On the whole, then, Solomons' people, the big winners of the military intervention, remain optimistic and hopeful but
wary still as the above survey indicates. This leads to the question of who then were the big losers in the military
intervention. People quoted RAMSI's success in collecting a large number of guns, named some of the warlords behind
prison bars and how they now enjoyed a high-level of personal and community peace. In the minds of majority of people,
RAMSI's most outstanding success has been to bring the nation a level of peace and order badly missing over the previous
five years.
However, there is a significant falling away on the other three issues. The Justice System Working, for instance, drew
lower results than security partly from the nature of the justice system. Collecting guns, jailing warlords, and
restoring basic peace produced quick, dramatic results. Justice system proceedings--police investigations, court
processes, sentencing and jailing--are a much more drawn out affair and work at a slower pace. But people were not shy
to observe that few senior politicians have yet to feel the full sting of the law and their rightful place in a Rove
cell. Crooked politicians, unsavoury business men, coup plotters and their cronies have yet to see the inside of a court
house and until they do, then the nation as a whole continues to be the big looser!

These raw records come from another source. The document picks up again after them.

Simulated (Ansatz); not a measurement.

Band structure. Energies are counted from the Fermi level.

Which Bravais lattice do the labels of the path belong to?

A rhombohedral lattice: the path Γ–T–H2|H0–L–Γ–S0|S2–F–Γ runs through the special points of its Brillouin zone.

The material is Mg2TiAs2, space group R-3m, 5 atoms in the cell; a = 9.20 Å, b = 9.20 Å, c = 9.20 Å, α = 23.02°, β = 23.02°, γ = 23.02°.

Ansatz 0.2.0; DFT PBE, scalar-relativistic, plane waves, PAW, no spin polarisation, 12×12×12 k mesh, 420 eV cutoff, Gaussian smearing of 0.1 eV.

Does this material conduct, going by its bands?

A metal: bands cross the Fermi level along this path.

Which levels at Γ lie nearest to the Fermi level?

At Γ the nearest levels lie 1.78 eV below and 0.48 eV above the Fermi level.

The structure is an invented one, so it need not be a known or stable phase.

What is the Solomons future? People seek The Better Life! They search for a modest increase in economic well being,
increased employment both in town and the village, a definite reduction in store prices, lessening of transport costs
and a growth in the ability to pay modest school fees. Most of those who were surveyed understand that a year is a short
period of time compared to the years that the Social Unrest grew and spun out of control.
However, The Better Life doesn't come on its own. There is no magic bullet. People want and need constant massive
information, education and awareness-building campaigns on the causes and solutions of our recent Social Unrest.
Citizens appreciate greatly the new levels of security ushered in by RAMSI. But that's history!
What is needed now are programs geared for The Better Life for the poorest which is not happening. Pouring investment,
energy and time into Big Time Operations--Gold Ridge, SIPL, Honiara itself, etc.--as necessary as they may be can not be
paid for at the expense of the village and the villager. It's these very past policies that carry much of the fault why
so many suffered so much at the hands of so few.